I discovered The Groundhogs first through their 1972 album Who Will Save The World? The Mighty Groundhogs. I must’ve picked it up in high school at my local treasure trove, Sound Exchange, in the heart of Montrose, the coolest area of Houston to a young girl in search of hedonism. As was usual in this pre-internet era, I bought the record for the cover, I was obsessed with comics at the time, particularly Love & Rockets, Eightball, Hate - all the Fantagraphics classics - so The Groundhogs spoke to that obsession, though musically, I can’t recall what that album even sounds like.

A few years later while attending University Of Texas, I discovered The Groundhogs’ Split at the Austin branch of Sound Exchange. The staff in Austin weren’t as knowledgeable or as friendly as the Houston crew so I was left completely on my own, which worked well with my lunch break schedule as I was able to visit the shop on a near daily basis and get first dibs on the used records passing through the store. No matter what, I’d search every genre bin every time, because there were always sneaky customers like myself who would hide records in sections you thought no one bothered with so you could come back and pick them up later when you had a bit more cash.

Split was in the discounted section and it was once again the cover that immediately drew me in. It spoke to the pre-teen me who had been initiated into rock’s sexual power through my uncle’s eight-track and heavy metal vinyl collection. That was in Welch, West Virginia, so his record collection wasn’t massive, pretty much the only place in town to pick up records and tapes was Murphy’s, a general store like Woolworths where the music options were limited, though you could fill up on ‘80s confectionary and even buy a live monkey (no joke). Perhaps the small nature of his collection meant I poured over every release to such a degree that I always found some sort of magic that seemed perfectly keyed to me, Heather Leigh. Ted Nugent’s Scream Dream was always at the front of the stack though I hated the music except Wango Tango, yet I found the grotesque cover strangely alluring, the way Nugent’s arms morphed into the guitar and all those bulging veins. AC/DC’s If You Want Blood, You’ve Got It featured photos of Angus Young being impaled by his guitar which I took as 100% real.

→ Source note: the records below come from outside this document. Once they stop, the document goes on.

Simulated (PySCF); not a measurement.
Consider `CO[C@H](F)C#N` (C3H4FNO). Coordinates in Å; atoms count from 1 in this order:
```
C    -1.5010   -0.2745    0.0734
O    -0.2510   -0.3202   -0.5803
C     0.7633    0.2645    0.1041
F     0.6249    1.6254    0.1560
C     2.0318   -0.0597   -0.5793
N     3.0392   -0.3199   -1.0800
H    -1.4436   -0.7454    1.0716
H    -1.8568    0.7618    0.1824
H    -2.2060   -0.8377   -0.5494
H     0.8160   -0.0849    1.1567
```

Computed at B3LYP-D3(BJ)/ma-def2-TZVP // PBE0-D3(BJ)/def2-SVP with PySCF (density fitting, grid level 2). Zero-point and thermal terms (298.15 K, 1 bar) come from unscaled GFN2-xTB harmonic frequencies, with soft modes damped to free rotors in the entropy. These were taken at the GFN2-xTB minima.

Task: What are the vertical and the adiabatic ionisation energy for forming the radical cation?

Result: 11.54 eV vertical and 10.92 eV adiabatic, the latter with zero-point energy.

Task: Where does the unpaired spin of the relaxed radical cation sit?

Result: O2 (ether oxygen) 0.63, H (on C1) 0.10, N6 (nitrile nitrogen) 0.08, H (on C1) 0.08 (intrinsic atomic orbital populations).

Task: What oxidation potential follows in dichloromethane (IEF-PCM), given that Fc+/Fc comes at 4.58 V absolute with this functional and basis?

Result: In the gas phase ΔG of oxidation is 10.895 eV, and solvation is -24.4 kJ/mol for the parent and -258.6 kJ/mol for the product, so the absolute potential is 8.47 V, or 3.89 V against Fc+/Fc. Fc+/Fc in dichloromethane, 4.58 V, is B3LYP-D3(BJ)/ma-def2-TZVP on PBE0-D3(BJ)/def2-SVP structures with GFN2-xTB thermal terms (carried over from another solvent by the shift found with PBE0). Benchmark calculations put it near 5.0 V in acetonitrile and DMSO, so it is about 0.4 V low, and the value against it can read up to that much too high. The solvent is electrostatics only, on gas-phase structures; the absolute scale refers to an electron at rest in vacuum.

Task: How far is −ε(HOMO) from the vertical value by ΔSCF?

So staring at Split for the first time hit my pre-teen G spot. I was drawn in further by the fact that all three musicians had their eyes closed in ecstasy. The live action shot on the back confused me, was this actually a live record? I loved the ambiguity of it all. The cover looked like a reflective pool, a sound mirror exaggerated by the laminated sleeve. I was desperate to listen to it immediately but that would mean testing it on the shop’s only record player that blasted through the whole store, and a week previously while checking out a few Jimmie Rodgers records, a woman and her young son had left in a rage and the chick behind the counter told me they’d never had anyone complain so angrily.

So I picked it up along with Harry Partch’s Delusion Of The Fury, clocking that the first side of The Groundhogs was the album’s title split into 4 pieces; was this also a conceptual record with an avant-garde nod? Blasting it alone at home I thought, 'Now this is a guitar sound that delivers on the promise.' The searing guitar on Split along with Tony McPhee’s smeared vocals, elevated the group above an average white blues band and made them seem a hell of a lot weirder than ZZ Top (who to be fair were so ubiquitous in Texas that it took me some years away from the state to recognise their genius). I rate McPhee’s playing close to Hendrix, just pure sex electric, the body as instrument with a perfect fuzz tone.

It’s a record I put on to energise. Any time of day it works instantly to brighten whatever space you’re in. The definition of a mood brightener. The last occasion was just a few weeks ago. I live in a top floor tenement flat and unusually, a squirrel was scaling the neighbouring roof precariously until he tumbled into the gutters. As ‘Cherry Red’ played, he slid down the long black pipe on the side of the building, stopping on a window sill here and there along the way to avoid splatting to the bottom in one swoop, his movements seemed perfectly timed to the music or rather this record is so supremely psychedelic that it echoes its environment, the shimmering blades of sound bouncing and reflecting off of every surface.

This is a huge sound for a trio and a rock record you can really dance to. The slowed down guitar invokes the sounds of another childhood favourite of mine, The Chilling, Thrilling, Sound of The Haunted House and every time I hear ‘Junkman’, it reminds me of MEV’s Leave The City. The trio went as far out as possible only to come back in. Is Split the sound of a man losing his mind? “I can't accept life isn't a dream, it doesn't seem real any more.” I feel you, McPhee!